In our first special report on retail, KidScreen assigned four reporters in four different U.S. centers-New Jersey, Chicago, Los Angeles and Tucson-to examine and rate the merchandising of children’s interactive software and videos. They looked at everything from customer service to in-store displays to the way companies were branding their products at the retail level. We included major chains and small independent stores, computer specialty shops and bookstores.
Egghead Software, Tucson, Arizona
Walking into the entertainment section of a chain software store like Egghead Software can be something of an eye opener. This Tucson, Arizona, location, one of 165 around the country, is glitzy and appealing and at first glance, it’s hard to know where to start.
Salespeople are easy to find and after asking one of them to suggest the titles of a couple of popular games for teenagers, there is a choice to be made between Duke Nukem, a bloody, gory one, and Spycraft, the more realistic bloody, gory one. Apparently, these are the titles that are going to put a smile on a teenager’s face.
Most of the packages in the store have ratings and content descriptions on them. There is a poster on the wall stating that Egghead supports the ESRB (Entertainment Software Rating Board) and RSAC (Recreational Software Advisory Council) rating systems. But the salespeople seem hard-pressed to give a clear answer as to who is doing the rating, why there are two different systems, or exactly what some of the terms used in the ratings mean. Just what constitutes a mild expletive? What is the difference between a three and a four on the RSAC blood and gore and gratuitous violence thermometer?
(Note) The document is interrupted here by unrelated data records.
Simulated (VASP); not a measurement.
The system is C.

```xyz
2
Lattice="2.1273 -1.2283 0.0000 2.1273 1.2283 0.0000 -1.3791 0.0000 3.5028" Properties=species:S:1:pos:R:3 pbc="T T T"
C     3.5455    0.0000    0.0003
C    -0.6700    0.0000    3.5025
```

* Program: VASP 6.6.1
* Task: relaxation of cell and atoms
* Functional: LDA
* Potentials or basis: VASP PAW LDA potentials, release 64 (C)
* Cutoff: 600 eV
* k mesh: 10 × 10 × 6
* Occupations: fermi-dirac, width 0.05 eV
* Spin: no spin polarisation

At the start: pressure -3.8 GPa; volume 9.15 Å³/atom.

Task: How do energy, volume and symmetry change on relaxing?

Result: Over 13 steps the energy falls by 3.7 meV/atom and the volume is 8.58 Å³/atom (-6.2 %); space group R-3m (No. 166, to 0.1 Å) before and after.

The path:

Despite a certain amount of ambiguity, the ratings on the packages are helpful in steering around the blood and gore, past the sex and violence and towards something that a parent could feel more comfortable buying for a teenager, though, a game called Wizardry Gold, labeled as appropriate for ages six to adult, has a cover that depicts a female that looks like a cross between Madonna and Conan the Barbarian-for a six-year-old?
Egghead’s children’s section is divided into categories (top sellers, interactive books, arts and creativity, math, science, language arts, social studies, games, and finally the largest, early learning), and all children’s titles are listed on a card created by the store with a blurb about the software, the hardware requirements to run it and the price. Most of the software in the children’s section is aimed at kids 12 and under and is labeled for age appropriateness. This department of the store gets an A+ for layout and content.
Added incentives to shop here include an area set up for kids to screen videos to occupy them while their parents are shopping, a five-percent discount card, available for the asking, a toll-free number (1-800-EGGHEAD), and a Web site (http://www.egghead.com) with information on products, pricing and ordering. From Egghead’s home page, there is a link to Ziff Davis, a publisher of technology publications to help with purchasing decisions.
Egghead rates a nine out of 10 for the overall shopping experience. It would be hard to make a trip to Egghead without buying something, or at least coming away with a wish list.